This coming Sunday is the 5th Sunday in Lent, Year C. In yesterday’s post all the accusers and the crowd of people had left the scene. This prepares for the fourth and final stage of this story–Jesus’ response to the woman (vv. 10-11). He straightens up and asks for a report of what happened, as if he had been totally oblivious to what took place as he concentrated on his writing. He does not ask her about the charges but rather about that aspect of the situation most heartening to the woman: Woman, where are they? Has no one condemned you? (v. 10).
But there is one left who could still execute the judgment; the required eyewitness had left the scene. Is she hopeful at this point or still quite frightened? We can only speculate as to whether the woman was familiar with Jesus and his embodiment of the mercy of God. In any case, she becomes a memorable example of the fact that “God did not send his Son into the world to condemn the world, but that the world might be saved through him” (3:17). Jesus says to her, “Neither do I condemn you. Go, and from now on do not sin any more” (8:11).

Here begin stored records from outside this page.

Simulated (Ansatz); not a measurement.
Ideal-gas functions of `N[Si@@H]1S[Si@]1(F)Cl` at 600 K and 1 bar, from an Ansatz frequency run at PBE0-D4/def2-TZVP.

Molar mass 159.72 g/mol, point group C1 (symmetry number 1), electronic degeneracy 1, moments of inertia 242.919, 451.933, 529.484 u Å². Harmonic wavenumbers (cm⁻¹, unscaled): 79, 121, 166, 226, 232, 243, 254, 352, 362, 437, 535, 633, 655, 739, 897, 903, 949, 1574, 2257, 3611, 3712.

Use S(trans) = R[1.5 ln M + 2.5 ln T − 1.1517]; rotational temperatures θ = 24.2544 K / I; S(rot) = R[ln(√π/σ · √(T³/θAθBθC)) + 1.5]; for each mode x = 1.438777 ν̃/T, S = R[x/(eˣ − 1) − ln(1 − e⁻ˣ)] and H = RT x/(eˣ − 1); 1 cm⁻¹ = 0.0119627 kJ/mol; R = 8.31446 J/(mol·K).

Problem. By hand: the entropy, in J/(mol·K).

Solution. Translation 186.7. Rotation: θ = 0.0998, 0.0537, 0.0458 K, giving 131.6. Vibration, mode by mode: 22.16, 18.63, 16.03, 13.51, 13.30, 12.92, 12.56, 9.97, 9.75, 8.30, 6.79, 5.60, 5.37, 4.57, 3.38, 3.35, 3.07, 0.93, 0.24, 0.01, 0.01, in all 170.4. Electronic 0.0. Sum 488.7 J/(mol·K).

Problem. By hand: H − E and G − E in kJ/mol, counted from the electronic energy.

There are two schools of thought about Jesus’ final words to the woman. One line of thought holds that not condemning is different than forgiveness. The woman had as yet given no sign of repentance or of faith. What Jesus does is to show mercy and to call her to righteousness. He condemned the sin and not the sinner. But more than that, he called her to a new life in which not only is forgiveness of sins available, but a new quality of life that overcomes the power of sin (cf. 8:32-36; 1 Jn 3:4-6).
The other school of thought is that Jesus has forgiven this instance of her sin, but it is a mercy of this moment and now she needs to leave her life of sin, to amend the whole of her life.